Key Insights for Mastering SQL Queries Using Tinder Data Example

""

Going from zero to one can be daunting in any endeavor. The same is true for learning new programming languages, even simple ones like SQL. In this article, we’ll take a look at some key insights that will help you understand the nuances of SQL queries. If you’ve never used SQL, you’re in the right place.

When learning anything new, you’ll find that there are always some key insights or tips that can help you on your way. Learning SQL queries is no different. Today, we’ll explore some ways you can accelerate your understanding of basic SQL queries, with visualization and analogies as the main drivers of mastery. With the basics covered, we’ll look at some important ways you can expand your SQL knowledge with exercises. This article is intended for complete newbies who have never worked with SQL in their lives.
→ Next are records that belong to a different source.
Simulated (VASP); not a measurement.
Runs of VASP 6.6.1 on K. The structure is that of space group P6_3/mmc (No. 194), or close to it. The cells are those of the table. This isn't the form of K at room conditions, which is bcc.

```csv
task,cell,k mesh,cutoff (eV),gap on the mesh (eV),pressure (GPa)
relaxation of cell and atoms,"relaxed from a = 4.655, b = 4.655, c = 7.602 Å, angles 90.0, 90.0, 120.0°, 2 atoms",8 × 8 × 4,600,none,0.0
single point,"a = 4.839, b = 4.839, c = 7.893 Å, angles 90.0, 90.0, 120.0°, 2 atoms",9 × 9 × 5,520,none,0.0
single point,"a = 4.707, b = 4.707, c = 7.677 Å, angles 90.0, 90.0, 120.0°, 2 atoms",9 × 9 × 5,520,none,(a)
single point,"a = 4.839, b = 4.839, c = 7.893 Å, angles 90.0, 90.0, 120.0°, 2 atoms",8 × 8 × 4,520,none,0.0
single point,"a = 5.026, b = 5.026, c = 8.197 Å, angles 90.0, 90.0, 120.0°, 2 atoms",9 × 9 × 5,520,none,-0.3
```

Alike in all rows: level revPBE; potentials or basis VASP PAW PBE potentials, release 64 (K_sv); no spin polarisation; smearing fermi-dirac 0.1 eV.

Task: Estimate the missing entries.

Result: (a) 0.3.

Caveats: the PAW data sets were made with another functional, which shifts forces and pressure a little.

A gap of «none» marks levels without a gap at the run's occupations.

Laying the groundwork with SELECT

Let’s say you’ve installed Tinder and are looking at the collection of profiles available to you. The value you want to derive is simple: you’re interested in finding a date from among an array of profiles. But there are far too many profiles; you need to refine your search. Perhaps you prefer a tall man or a blue-eyed woman. Whatever your preference, you’ll need to define and refine your interests. The same process is true for the SELECT clause in SQL statements: you want to select some data and filter it by specifying certain criteria.

So if you’d like to translate your Tinder request into a query, you’d write something like:

SELECT NAME, SURNAME FROM TINDER_PROFILES;

The best way to make the syntax stick is to read the statement aloud. Think of it as commanding the database to do something:

There’s a reason why SQL is so intuitive: it’s a fourth-generation programming language (4GL). As such, SQL is really simple to use and understand. If we would like to refine our search, we’d simply need to add a new clause to the statement to form a more complex query:

SELECT NAME, SURNAME FROM TINDER_PROFILES 
WHERE eye_color = ‘blue’ and sex = ‘F’;

In this statement, we’re simply refining our search to reduce the number of profiles we receive from the table named TINDER_PROFILES. How can you describe a database table? Think of it as a collection of every profile out there, where each profile has attributes like name, surname, sex, eye_color, and others. To make the statement more readable, just imagine that the equality sign reads as ‘is’ in the above query.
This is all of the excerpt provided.